[jira] [Comment Edited] (HBASE-25913) Introduce EnvironmentEdge.currentTimeAdvancing

Andrew Kyle Purtell (Jira) Thu, 27 May 2021 19:33:04 -0700


    [ 
https://issues.apache.org/jira/browse/HBASE-25913?page=com.atlassian.jira.plugin.system.issuetabpanels:comment-tabpanel&focusedCommentId=17352925#comment-17352925
 ]


Andrew Kyle Purtell edited comment on HBASE-25913 at 5/28/21, 2:32 AM:
-----------------------------------------------------------------------

I've put together a JMH based harness, attached to this JIRA. JMH is GPLed so 
we cannot include this in the project, but it is fine for standalone work. 

Build with Maven, 'mvn clean install'.

Run like:
{noformat}
java -jar ./target/benchmarks.jar BenchHRegionIncrementAdvancingClock -f 0 -t 1
{noformat}

-f 0 is to avoid forks, for some reason JMH doesn't work for me if forking
-t 1 is single thread

I have a lot of work to do yet characterizing performance in real conditions 
that matter, but the results so far comport with what you'd expect. The current 
System.currentTimeMillis based EnvironmentEdge.currentTime() measures at a mean 
of 61.237 nanoseconds, as baseline. My IncrementAdvancingClock alternative 
measures at a mean of 66.885 nanoseconds. Very little difference is expected 
here because I haven't done experiments with thread contention yet. Coming 
soon. My SpinAdvancingClock takes exactly until the next tick on my MacOS dev 
box, which is 999265.726 nanoseconds, which is just shy of 1 millisecond. My 
YieldAdvancingClock alternative takes 1304904.706  nanoseconds, which is ~1.3 
milliseconds, which is about the tick resolution and also some overhead for the 
small sleep used to yield the thread. This is exactly what you'd expect and not 
terribly interesting. IncrementAdvancingClock is probably the best choice, 
unless there are concerns about the incrementing aspect of it getting too far 
ahead of real time and causing temporal discontinuities, in which case 
SpinAdvancingClock has less overhead than YieldAdvancingClock but will raise 
CPU utilization probably for the spinning. 

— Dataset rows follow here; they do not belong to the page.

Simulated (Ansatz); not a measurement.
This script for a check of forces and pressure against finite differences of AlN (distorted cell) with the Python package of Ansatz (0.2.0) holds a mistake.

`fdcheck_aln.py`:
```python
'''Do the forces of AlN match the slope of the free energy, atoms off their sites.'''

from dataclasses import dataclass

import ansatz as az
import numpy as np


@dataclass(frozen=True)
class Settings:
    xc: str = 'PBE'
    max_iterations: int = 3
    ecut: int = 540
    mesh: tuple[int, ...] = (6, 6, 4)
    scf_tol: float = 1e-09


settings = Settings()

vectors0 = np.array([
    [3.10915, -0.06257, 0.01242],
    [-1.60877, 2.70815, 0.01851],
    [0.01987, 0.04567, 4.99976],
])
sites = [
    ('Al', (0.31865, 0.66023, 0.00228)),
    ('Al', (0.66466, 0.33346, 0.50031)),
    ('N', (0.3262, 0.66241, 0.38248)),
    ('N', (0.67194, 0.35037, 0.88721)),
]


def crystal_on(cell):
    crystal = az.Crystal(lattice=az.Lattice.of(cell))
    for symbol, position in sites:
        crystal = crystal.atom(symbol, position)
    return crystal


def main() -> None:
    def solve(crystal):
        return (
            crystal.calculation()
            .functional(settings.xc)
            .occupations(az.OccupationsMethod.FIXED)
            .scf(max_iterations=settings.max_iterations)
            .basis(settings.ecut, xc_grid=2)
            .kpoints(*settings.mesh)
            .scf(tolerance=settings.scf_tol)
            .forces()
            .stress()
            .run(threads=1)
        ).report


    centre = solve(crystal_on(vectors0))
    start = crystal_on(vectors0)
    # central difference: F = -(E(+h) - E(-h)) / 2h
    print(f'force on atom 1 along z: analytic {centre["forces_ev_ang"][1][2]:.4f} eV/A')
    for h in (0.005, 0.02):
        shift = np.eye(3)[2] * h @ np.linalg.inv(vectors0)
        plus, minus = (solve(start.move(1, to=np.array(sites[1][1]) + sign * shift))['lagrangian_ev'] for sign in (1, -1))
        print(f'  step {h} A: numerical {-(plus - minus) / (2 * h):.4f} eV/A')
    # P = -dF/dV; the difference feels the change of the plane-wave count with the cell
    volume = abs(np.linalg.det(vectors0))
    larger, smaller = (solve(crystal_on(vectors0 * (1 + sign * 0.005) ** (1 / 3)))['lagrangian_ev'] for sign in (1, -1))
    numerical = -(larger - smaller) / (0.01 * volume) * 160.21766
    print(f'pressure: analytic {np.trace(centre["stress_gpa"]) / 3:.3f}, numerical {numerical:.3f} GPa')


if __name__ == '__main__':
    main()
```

Remember that these times are only relevant if you call currentTimeAdvancing(), 
no matter the implementation. That call is done once per mutation RPC handling. 
The clock state is managed per region.

currentTime is unaffected. It has a mean of 60-70 nanoseconds. 




was (Author: apurtell):
I've put together a JMH based harness, attached to this JIRA. JMH is GPLed so 
we cannot include this in the project, but it is fine for standalone work. 

Build with Maven, 'mvn clean install'.

Run like:
{noformat}
java -jar ./target/benchmarks.jar BenchHRegionIncrementAdvancingClock -f 0 -t 1
{noformat}

-f 0 is to avoid forks, for some reason JMH doesn't work for me if forking
-t 1 is single thread

I have a lot of work to do yet characterizing performance in real conditions 
that matter, but the results so far comport with what you'd expect. The current 
System.currentTimeMillis based EnvironmentEdge.currentTime() measures at a mean 
of 61.237 nanoseconds, as baseline. My IncrementAdvancingClock alternative 
measures at a mean of 66.885 nanoseconds. Very little difference is expected 
here because I haven't done experiments with thread contention yet. Coming 
soon. My SpinAdvancingClock takes exactly until the next tick on my MacOS dev 
box, which is 999265.726 nanoseconds, which is just shy of 1 millisecond. My 
YieldAdvancingClock alternative takes 1304904.706  nanoseconds, which is ~1.3 
milliseconds, which is about the tick resolution and also some overhead for the 
small sleep used to yield the thread. This is exactly what you'd expect and not 
terribly interesting. IncrementAdvancingClock is probably the best choice, 
unless there are concerns about the incrementing aspect of it getting too far 
ahead of real time and causing temporal discontinuities, in which case 
SpinAdvancingClock has less overhead than YieldAdvancingClock but will raise 
CPU utilization probably for the spinning. 

Remember that these times are only relevant if you call currentTimeAdvancing(), 
no matter the implementation. 

currentTime is unaffected. It has a mean of 60-70 nanoseconds. 



> Introduce EnvironmentEdge.currentTimeAdvancing
> ----------------------------------------------
>
>                 Key: HBASE-25913
>                 URL: https://issues.apache.org/jira/browse/HBASE-25913
>             Project: HBase
>          Issue Type: Sub-task
>            Reporter: Andrew Kyle Purtell
>            Assignee: Andrew Kyle Purtell
>            Priority: Major
>             Fix For: 3.0.0-alpha-1, 2.5.0
>
>         Attachments: 
> 0001-HBASE-25913-Introduce-EnvironmentEdge.currentTimeAdv.patch, 
> jmh-HBASE-25913.tar.gz
>
>
> Introduce new {{EnvironmentEdge#currentTimeAdvancing}} which ensures that 
> when the current time is returned, it is the current time in a different 
> clock tick from the last time the {{EnvironmentEdge}} was used to get the 
> current time.
> When processing mutations we substitute the {{Long.MAX_VALUE}} timestamp 
> placeholder with a real placeholder just before committing the mutation. The 
> current code gets the current time for timestamp substitution while under row 
> lock and mvcc. We will simply use {{EnvironmentEdge#currentTimeAdvancing}} 
> instead of {{EnvironmentEdge#currentTime}} at this point in the code to 
> ensure we have seen the clock tick over. When processing a batch of mutations 
> (doMiniBatchMutation etc) we will call {{currentTimeAdvancing}} only once.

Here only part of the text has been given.